Turkey's 2021 results: high inflation and the lira’s fall

Turkey's 2021 results: high inflation and the lira’s fall

At the end of 2021, the inflation rate in Turkey reached a 19-year high. The reason for this was the currency collapse, which led to a sharp increase in the cost of imports. At the same time, commodity prices rose by 36% in December compared to the same period of the previous year. 

Price increases were also driven by nearly 54% year-on-year growth in transportation costs. The cost of food and beverages increased by 43.8%. Prices for household appliances and hotel services have increased by more than 40% compared to last year. 
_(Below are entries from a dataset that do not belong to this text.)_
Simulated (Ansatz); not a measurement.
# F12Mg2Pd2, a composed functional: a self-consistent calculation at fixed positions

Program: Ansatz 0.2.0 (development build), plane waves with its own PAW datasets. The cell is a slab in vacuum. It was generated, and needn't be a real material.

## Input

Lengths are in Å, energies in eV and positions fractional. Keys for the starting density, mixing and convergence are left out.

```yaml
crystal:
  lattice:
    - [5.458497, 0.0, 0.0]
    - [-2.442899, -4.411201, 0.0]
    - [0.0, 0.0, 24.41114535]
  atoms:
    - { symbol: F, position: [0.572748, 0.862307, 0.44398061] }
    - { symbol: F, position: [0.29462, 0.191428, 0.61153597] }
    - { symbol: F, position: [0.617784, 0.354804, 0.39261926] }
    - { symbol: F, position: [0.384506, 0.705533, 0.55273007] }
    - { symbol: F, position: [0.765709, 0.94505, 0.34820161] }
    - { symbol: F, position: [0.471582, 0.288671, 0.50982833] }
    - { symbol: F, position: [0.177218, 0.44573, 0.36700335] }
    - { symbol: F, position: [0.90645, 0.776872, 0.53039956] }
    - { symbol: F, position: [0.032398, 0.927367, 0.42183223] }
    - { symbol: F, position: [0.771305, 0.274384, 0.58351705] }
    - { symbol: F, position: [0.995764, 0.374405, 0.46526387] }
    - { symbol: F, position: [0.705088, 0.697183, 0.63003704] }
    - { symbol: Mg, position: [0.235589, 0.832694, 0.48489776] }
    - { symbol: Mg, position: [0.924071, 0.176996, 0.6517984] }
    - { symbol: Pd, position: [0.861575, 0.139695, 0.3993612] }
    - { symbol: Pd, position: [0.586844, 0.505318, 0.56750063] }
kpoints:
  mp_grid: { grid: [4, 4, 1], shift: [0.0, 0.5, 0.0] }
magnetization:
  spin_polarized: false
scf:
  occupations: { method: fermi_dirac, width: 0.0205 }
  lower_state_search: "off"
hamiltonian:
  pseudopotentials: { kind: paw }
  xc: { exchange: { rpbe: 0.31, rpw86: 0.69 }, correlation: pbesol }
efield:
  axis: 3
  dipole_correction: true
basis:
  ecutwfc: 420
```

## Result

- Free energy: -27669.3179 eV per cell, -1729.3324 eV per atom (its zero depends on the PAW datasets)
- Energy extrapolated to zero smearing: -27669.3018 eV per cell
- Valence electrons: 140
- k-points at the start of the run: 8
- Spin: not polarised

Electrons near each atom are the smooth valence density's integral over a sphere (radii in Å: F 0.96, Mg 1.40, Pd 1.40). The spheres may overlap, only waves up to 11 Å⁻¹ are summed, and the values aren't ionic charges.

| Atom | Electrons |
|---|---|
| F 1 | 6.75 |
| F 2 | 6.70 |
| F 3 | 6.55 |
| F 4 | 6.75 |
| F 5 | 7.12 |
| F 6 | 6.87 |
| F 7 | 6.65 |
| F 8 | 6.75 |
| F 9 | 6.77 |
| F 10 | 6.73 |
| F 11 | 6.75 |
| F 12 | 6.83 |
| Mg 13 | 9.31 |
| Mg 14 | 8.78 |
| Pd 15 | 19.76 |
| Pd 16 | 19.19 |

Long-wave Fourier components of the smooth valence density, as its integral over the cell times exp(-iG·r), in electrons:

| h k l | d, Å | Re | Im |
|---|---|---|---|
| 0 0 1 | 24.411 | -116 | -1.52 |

Over the past year, the Turkish lira has lost more than 40% in value against the US dollar. Such a sharp drop was caused by the new policy of the Central Bank of the country - lowering interest rates, not raising them, in the face of rapidly rising prices. At the same time, this course was supported by the President of the country, declaring foreign intervention the main cause of Turkey's economic problems. 

Soaring prices and a depreciating currency have already forced the government to take a series of emergency measures to try to protect workers and savers. So, in November 2021, Erdogan announced an increase in the minimum wage in the country by almost 50%, and also announced the creation of a new type of deposit account in the Turkish lira, the purpose of which is to protect depositors from devaluation. 

On January 4, 2022, Recep Tayyip Erdogan delivered a speech regarding Turkey's economic policy for the current year. The President noted that despite the difficulties, the country will stick to the course taken. The new economic model, which prioritizes the growth of production, exports and investment, will make the state much more developed. According to Erdogan, the export figure of $225 billion for 2021 shows that the country is on the right track.